This part is not “translation work” — it’s just us being bound by the same basic standards as other collaborators. We follow the client’s procedures; we do not run our own parallel investigation or contact people mentioned in the text.

6.2. Professional responsibilities (as language specialists)

Within the text itself, our safeguarding-related responsibilities are much more precise — and limited:

  1. Accuracy first, including syntax
    Our first duty is fidelity to the source: we do not add allegations, we do not remove or soften them, and we do not change the narrative angle of a sentence because we prefer a different framing. In general, we aim for fluid, idiomatic French — including rebranchement syntaxique and the usual strategies to avoid heavy, clumsy calques. But safeguarding, investigation and misconduct documents are areas where we act with extra caution: some syntactic choices are part of the message.
    If the English says: A girl was raped by a staff member, we do not decide to rewrite it as: Un membre du personnel a violé une fille on the grounds that the active form is a “better French”.
    That change is not just stylistic. It:
    — moves the subject from the girl to the staff member,
    — shifts the focus from “what happened to the girl” to “what the staff member did,”
    — can be read as a different level of assertion in an investigative or legal context.
    Those choices — whose perspective is foregrounded, how strongly responsibility is stated — belong to the author, investigator or judge, not to us.
    Our rule of thumb:
    We always recommend idiomatic, natural French, but in safeguarding texts we do not alter the sentence architecture in ways that change who is in focus, who is agent, or how firmly responsibility is framed.
  2. Correct safeguarding terminology
    We align with the client’s internal glossary, and if they don’t have one, we at least keep consistency within the project. We ensure that core terms and acronyms are used consistently and correctly:
    • safeguarding, SEA, PSEA, SH, victim, survivor, complainant, retaliation, whistle-blower, duty of care, etc.;
    • titles of policies and bulletins;
    • names of mechanisms (grievance mechanism, complaints mechanism, reporting line, etc.).
  3. Respect for institutional definitions and frameworks If a policy defines SEA, child, staff, associated personnel, etc., our translation must stick closely to that definition.
    • We do not “improve” the definition or add extra conditions.
    • We do not import wording from another organization’s definition because it is “more accurate.”
  4. Security and confidentiality of sensitive content Safeguarding-related texts often contain:
    • survivor accounts, investigation reports, disciplinary decisions, HR records.
    Our responsibilities here are standard but critical:
    • follow the client’s instructions on file transfer and storage;
    • avoid reusing sensitive material in general TMs or third-party tools without explicit agreement;
    • keep case details confidential.
  5. Knowing when to escalate — via the client’s channel, not ours
    If a text clearly describes abuse or exploitation as an allegation being raised, it is usually already inside an official process.
    If, exceptionally, you encounter content that appears to reveal a serious safeguarding incident outside that framework, you don’t act on your own initiative; you:
    • check the organization’s reporting procedure;
    • notify the designated focal point or your direct counterpart, in line with their protocol.
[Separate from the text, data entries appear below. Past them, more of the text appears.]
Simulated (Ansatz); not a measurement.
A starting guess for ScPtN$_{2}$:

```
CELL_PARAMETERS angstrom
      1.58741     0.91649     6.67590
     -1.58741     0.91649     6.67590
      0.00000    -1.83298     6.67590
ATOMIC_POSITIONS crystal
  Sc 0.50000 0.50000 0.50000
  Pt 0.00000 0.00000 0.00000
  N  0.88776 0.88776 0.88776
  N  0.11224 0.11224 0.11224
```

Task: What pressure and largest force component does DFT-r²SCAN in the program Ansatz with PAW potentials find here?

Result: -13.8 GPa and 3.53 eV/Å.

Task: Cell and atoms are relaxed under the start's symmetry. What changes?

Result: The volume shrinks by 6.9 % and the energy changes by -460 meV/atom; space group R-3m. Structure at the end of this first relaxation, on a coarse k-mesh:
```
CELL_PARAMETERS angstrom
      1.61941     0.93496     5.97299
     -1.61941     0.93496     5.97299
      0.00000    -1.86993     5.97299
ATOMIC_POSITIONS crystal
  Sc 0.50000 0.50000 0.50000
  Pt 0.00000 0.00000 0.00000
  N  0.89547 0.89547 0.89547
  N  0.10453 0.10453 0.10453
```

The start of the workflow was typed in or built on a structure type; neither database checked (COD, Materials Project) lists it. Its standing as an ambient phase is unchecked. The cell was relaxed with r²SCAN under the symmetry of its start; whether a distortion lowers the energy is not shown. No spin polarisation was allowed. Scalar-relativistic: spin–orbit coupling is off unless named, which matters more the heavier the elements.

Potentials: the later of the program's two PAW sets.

And that’s it. No commentary on the merits of the case, no detective work.


7. EN–FR microglossary: core safeguarding terms

Here is a small, translation-focused reminder of frequent terms. You would adapt it to your client’s preferences, of course.

  • Safeguarding
    • EN: safeguarding
    • Typical FR options: sauvegarde (des personnes) / sûreté et protection des personnes / politique de sauvegarde
    • Check how the client uses it in titles and internal comms.
  • Sexual exploitation and abuse (SEA)
    • EN: sexual exploitation and abuse (SEA)
    • FR: exploitation et abus sexuels (EAS)
    • In “PSEA”: protection from/against sexual exploitation and abuseprotection contre l’exploitation et les abus sexuels.
  • Sexual harassment (SH)
    • EN: sexual harassment
    • FR: harcèlement sexuel
    • Distinct from SEA in many policies (often framed as workplace misconduct rather than abuse of affected populations).
  • Affected populations/people receiving assistance
    • EN: affected populations; people receiving assistance; crisis-affected people.
    • FR: populations touchées; personnes concernées, etc..
    • Some organizations move away from bénéficiaires” alone; mirror the client.
  • Victim / Survivor / Complainant / Witness
    • EN: victim; survivor; complainant; witness.
    • FR: victime; survivant(e); plaignant(e); témoin.
    • Some organizations systematically favor “survivor” in narrative texts and keep “victim” for legal contexts; follow their pattern, don’t create your own.
  • Whistle-blower/retaliation
    • EN: whistle-blower; retaliation.
    • FR: lanceur / lanceuse d’alerte; représailles.
    • Often appears in clauses protecting staff who report SEA/safeguarding concerns.
  • People of diverse genders, sexualities or bodies (LGBTIQ+)
    • EN: LGBTIQ+ people; people of diverse sexual orientations, gender identities and expressions and sex characteristics.
    • FR: personnes lesbiennes, gays, bisexuelles, transgenres et intersexes (LGBTI); or personnes de diverses orientations sexuelles, identités et expressions de genre et caractéristiques sexuelles.
    • Many organizations have a standard SOGIESC formulation — always use the client’s.

Translator tip
For each new client, treat safeguarding terms as you would legal terminology: build a mini-glossary, get it validated, and then defend its consistency like a contract drafter defends a defined term.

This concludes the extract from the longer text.